Let’s talk about one of the fundamental things that you need to know when talking about data access.
Always, always, always know your units.
Binary vs Decimal
Computers have a natural affinity for binary units, or multiples of 1024.
Historically, people (like us!) who work with computers have borrowed the SI prefixes for multiples of 1000 (K-, M-, G-, etc) and abused them to mean the closest multiple of 1024. This tradition continues right up to the present day: “64 KB” in a computing context is quite naturally interpreted as 64 * 1024 = 65536 bytes.
However, in many contexts — including data storage and bandwidth — decimal units may be used. This is not the manufacturers trying to “trick” you, but rather it’s the normal and unavoidable friction that results from the proper use of SI units as decimal values (in physics, etc) running up against the computer industry’s abuse of them as binary values.
You need to be particularly careful when reading. If you accidentally read a decimal unit as a binary unit, you’ll be in for a surprise when you’ve got less than you expected. This only gets worse as the sizes increase.
SI unit | Pronounced | Meaning | … But Sometimes | Difference |
---|---|---|---|---|
k (K) | kilo | 1,000 | 1,024 | 2.4% |
M | mega | 1,000,000 | 1,048,576 | 4.86% |
G | giga | 1,000,000,000 | 1,073,741,824 | 7.37% |
T | tera | 1,000,000,000,000 | 1,099,511,627,776 | 9.95% |
P | peta | 1,000,000,000,000,000 | 1,125,899,906,842,624 | 12.6% |
Since 1999, the proper, IEEE-approved way to write 1024 has been with the Ki- prefix, and its siblings Mi-, Gi-. These are deliberately unambiguous and clearly denote that you want a multiple of 1024 rather than a multiple of 1000.
Binary unit | Unambiguous Meaning |
---|---|
Ki | 10241 |
Mi | 10242 |
Gi | 10243 |
Ti | 10244 |
Pi | 10245 |
The NIST has an excellent page with more details. Go, read it! It’s quick and to the point.
Unfortunately, the original SI prefixes will remain ambiguous until everybody stops abusing them to mean different things. It’ll be a tough habit for us to break, though – especially when it’s become so culturally ingrained. Still, you and I can do our part.
Resolving ambiguity when writing
I can’t emphasize this enough: If you’re writing and you need to use a value that uses a binary multiple, YOU SHOULD USE THE BINARY PREFIXES. It’s not that hard: write “64 KiB” instead of “64 KB”, and boom, you’re done. All you need to do is practice it a bit and it’ll become second nature.
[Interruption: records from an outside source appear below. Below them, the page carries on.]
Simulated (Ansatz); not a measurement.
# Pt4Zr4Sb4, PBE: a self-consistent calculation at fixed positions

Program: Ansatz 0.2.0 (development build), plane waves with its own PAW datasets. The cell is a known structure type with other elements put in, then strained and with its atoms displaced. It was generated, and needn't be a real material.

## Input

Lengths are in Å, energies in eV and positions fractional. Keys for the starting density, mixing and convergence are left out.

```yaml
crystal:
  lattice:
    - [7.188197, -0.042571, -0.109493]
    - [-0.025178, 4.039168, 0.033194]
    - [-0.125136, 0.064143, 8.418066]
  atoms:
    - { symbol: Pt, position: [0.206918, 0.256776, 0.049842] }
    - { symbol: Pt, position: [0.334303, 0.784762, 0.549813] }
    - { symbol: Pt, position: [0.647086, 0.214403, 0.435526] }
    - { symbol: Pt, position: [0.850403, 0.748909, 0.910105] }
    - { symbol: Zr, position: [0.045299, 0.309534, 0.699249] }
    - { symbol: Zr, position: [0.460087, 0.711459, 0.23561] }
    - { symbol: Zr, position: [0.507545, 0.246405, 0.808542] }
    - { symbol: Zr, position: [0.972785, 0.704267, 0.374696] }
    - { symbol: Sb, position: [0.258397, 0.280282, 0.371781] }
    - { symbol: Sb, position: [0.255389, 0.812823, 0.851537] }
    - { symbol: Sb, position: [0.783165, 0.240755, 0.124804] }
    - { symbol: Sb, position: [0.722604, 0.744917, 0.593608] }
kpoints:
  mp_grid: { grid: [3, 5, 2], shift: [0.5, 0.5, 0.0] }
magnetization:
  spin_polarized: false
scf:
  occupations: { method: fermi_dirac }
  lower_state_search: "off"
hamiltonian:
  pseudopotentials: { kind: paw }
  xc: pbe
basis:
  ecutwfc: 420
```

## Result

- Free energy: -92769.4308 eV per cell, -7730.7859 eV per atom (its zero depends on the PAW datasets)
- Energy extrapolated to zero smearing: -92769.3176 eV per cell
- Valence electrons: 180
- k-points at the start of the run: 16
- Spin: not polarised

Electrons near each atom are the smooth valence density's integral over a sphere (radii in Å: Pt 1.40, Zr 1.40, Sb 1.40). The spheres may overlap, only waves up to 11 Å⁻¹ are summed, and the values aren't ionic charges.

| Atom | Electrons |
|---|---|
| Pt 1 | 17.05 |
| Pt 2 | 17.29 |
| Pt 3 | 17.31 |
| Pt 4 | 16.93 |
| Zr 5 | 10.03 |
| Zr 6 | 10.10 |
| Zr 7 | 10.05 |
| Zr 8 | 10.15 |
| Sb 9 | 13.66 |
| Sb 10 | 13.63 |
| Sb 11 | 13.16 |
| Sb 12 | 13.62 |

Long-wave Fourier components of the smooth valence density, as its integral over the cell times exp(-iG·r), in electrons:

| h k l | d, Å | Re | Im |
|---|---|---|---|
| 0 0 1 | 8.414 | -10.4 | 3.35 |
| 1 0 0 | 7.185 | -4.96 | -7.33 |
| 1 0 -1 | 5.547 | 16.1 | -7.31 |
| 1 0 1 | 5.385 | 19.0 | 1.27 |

Ah, but what if you’re writing and you need to use decimal units? Unfortunately, if I really want to communicate that something can transfer 9 million bytes per second, that’s a bit harder to write. I can’t just say “9 MB/s” because you may assume I meant binary units but was just too dumb to write “9 MiB/s”.
In those cases, I’ve found that the simplest way to disambiguate is to write both the decimal and binary values: “The speed is 9 MB/s = 8.58 MiB/s”.
Resolving ambiguity when speaking
The IEC recommendation is to use special pronunciations with “-bi-” in the middle, as in: “kibibyte”, “gibibyte”, “mebibyte”, etc.
Frankly, this suggestion is crap.
Nobody I know actually does this, and you’re likely to confuse people and sound like a dork if you try. Go ahead, try it — say it out loud. My favorite ludicrous example is “gibibyte”. Tongue twister, isn’t it? Say it three times fast and you’re well on your way to rubber baby buggy bumpers.
Instead, I prefer to add an explicit qualifier and say “binary megabyte” or “decimal megabyte”. This is perfectly clear to every computer programmer I’ve ever spoken to, even those who aren’t aware of the binary/decimal confusion problem. It works beautifully.
In spoken contexts (and only then) I’ll happily shorten this to “megabyte” if I feel the context is clear — just as you might just say “John” if there’s only one in the room, but “John Smith” or “John Thompson” if there is more than one John nearby.
Resolving ambiguity when reading or listening
This one ultimately depends on context.
Any discussion of computer memory or RAM will typically use binary units. If someone says “allocate 64K”, it’s probably safe to assume they mean 65536 bytes.
Discussions of disk capacities or data bandwidths are normally written with decimal units. I like to imagine that this is because cramming bits onto a disk or through a wire is a task laden with physics, so the units are naturally the standard SI units.
In the middle, you’ll find a lot of confusion when you talk about transferring from disk (or network) to RAM, or vice versa. If a computer programmer is talking about how fast they can fill memory, they are probably thinking in binary units. If a filesystem or network person is talking about how fast an interface or device performs, they are probably thinking in decimal units. Be careful to use the right one!
What | Interpretation | Rewritten Without Ambiguity | |
---|---|---|---|
1 Gb/s Ethernet | decimal | 1 Gb/s (953 Mib/s) Ethernet | |
8 GB RAM | binary | 8 GiB RAM | |
2 TB hard drive | decimal | 2 TB (1.81 TiB) hard drive | |
200 MB file size | binary | 200 MiB file size | |
1.5 Mb/s cable modem | decimal | 1.5 Mb/s (1.43 Mib/s) cable modem | |
6.9 MB/s 5x DVD speed | decimal | 6.9 MB/s (6.6 MiB/s) 5x DVD speed | |
16.6 MB/s 12x DVD speed | decimal | 16.6 MB/s (15.85 MiB/s) 12x DVD speed | |
9 MB/s 2x Blu-ray speed | decimal | 9 MB/s (8.58 MiB/s) 2x Blu-ray speed | |
9.4 GB DVD capacity | decimal | 9.4 GB (8.75 GiB) DVD capacity | |
50 GB Blu-ray capacity | decimal | 50 GB (46.56 GiB) Blu-ray capacity |
What you can do
Start using binary units when writing, and, if necessary, qualify with “binary” or “decimal” when speaking. It’s easy, it’s safe, and it puts you into the cool club of kids who speak without ambiguity.
If you’re reading or talking to someone who doesn’t use the binary units, make sure you know the context.
Watch out for translation errors.
And, of course, suggest that the other person pick up the habit of using the binary units too. :-)